Namazu, a giant catfish, and Kashima, a god of thunder and swords, feature large in these Japanese prints from the The Edo period (江戸時代, Edo jidai) or Tokugawa period (徳川時代, Tokugawa jidai), 1603 and 1868, when Japan was under the rule of the Tokugawa shogunate and the country’s 300 regional daimyō.
Often anthropomorphic, the namazu appear on both land and sea. One huge namazu was blamed for the Great Ansei Earthquake, a 7.0 earthquake that happened below Edo (now known as Tokyo) in November, 1855. The disaster resulted in the deaths of nearly 7,000 people and the destruction of some 14,000 homes. Just two days after the event colourful ukiyo-e woodblock prints depicting giant catfish went in sale.
Even though the namazu was held responsible for the disaster, many considered it a yonaoshi daimyōjin (god of “world rectification”), an “avenger of social injustice”. The rich had hoarded their wealth. But earthquakes disturbed their treasure troves and scattered money among the people.
As many as 400 different namazu-e prints were produced before the government grew worried by their increasing satirical themes. Within two months of their creation, namazu-e were banned and the woodblocks smashed.
This print claims to offer protection from earthquakes. The god Kashima and prostitutes from the Yoshiwara red-light district express their anger toward the catfish responsible for earthquakes.
The Namazu Legend
Legend had it that the giant Namazu lived underground, pinned by Kashmina beneath the foundation stone (a large rock known as kaname-ishi) of a local shrine. When Kashima went away at a gathering for various gods, he left Ebisu (god of fishing and commerce) in charge. Ebisu slept on the job (see lead image above). A namazu’s frenzied thrashing triggered the earthquake.
Kashima rushed home on horseback. Raijin, the thunder god, defecated drums. Large gold coins fall from the sky, symbolizing the redistribution of wealth from the greedy to the carpenters and builders who would rebuild the destroyed infrastructure, and the prostitutes they’d pay.
A mob of earthquake victims seeks revenge on a namazu and its children.
This print claims to prevent earthquake damage to one’s home if attached to the ceiling. It shows a group of remorseful catfish apologizing to the god Kashima for causing earthquakes while he was away.

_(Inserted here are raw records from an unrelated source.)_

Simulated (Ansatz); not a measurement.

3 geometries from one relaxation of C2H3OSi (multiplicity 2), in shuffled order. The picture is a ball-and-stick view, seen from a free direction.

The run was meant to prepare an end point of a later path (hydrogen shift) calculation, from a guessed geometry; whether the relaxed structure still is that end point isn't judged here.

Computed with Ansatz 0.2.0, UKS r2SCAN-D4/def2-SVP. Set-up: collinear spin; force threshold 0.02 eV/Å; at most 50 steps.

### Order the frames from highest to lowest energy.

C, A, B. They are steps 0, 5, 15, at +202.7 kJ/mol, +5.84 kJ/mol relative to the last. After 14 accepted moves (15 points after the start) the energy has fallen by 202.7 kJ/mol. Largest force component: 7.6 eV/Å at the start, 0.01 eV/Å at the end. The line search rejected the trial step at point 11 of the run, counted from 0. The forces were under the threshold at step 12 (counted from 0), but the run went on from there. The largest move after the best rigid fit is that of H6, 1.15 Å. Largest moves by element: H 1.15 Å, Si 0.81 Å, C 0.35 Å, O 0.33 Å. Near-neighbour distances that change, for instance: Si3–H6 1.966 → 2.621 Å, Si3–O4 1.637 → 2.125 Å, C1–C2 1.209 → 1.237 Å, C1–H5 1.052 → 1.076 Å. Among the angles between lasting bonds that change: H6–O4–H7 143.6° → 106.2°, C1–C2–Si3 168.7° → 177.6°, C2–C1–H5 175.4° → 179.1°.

Namazu are seen rescuing people from the rubble.
Daikoku, the popular god of wealth, restrains a namazu and showers people with money
Kashima restrains a namazu using the kaname-ishi rock
The god Kashima is pictured in the top right corner. The kaname-ishi rock, portrayed as a person, stands on the head of the catfish, while a crowd of people try to subdue the giant beast. The people on the left who are not helping subdue the catfish include construction workers and others who typically profit from earthquakes.
This print is a reference to the old Japanese saying, “The most frightening things are earthquakes, thunder, fires, and fathers.” Here, a namazu plays janken (paper-rock-scissors) with the gods of thunder and fire while an elderly man (father) looks on.
The god Kashima stabs a namazu. The crowd of onlookers is divided into two groups. The people in the top half of the picture are labeled as “smiling” (those who benefit from the earthquake) and the people at the bottom are labeled as “weeping” (those who are harmed by the earthquake). The top group includes a carpenter, a plasterer, a lumber salesman, a blacksmith and a roofer, as well as an elite courtesan, an ordinary prostitute, a physician, and sellers of ready-to-eat foods. The bottom group includes a teahouse proprietor, an eel seller, various entertainers such as musicians, comedians and storytellers, a seller of luxury goods, a diamond seller, and a seller of imported goods.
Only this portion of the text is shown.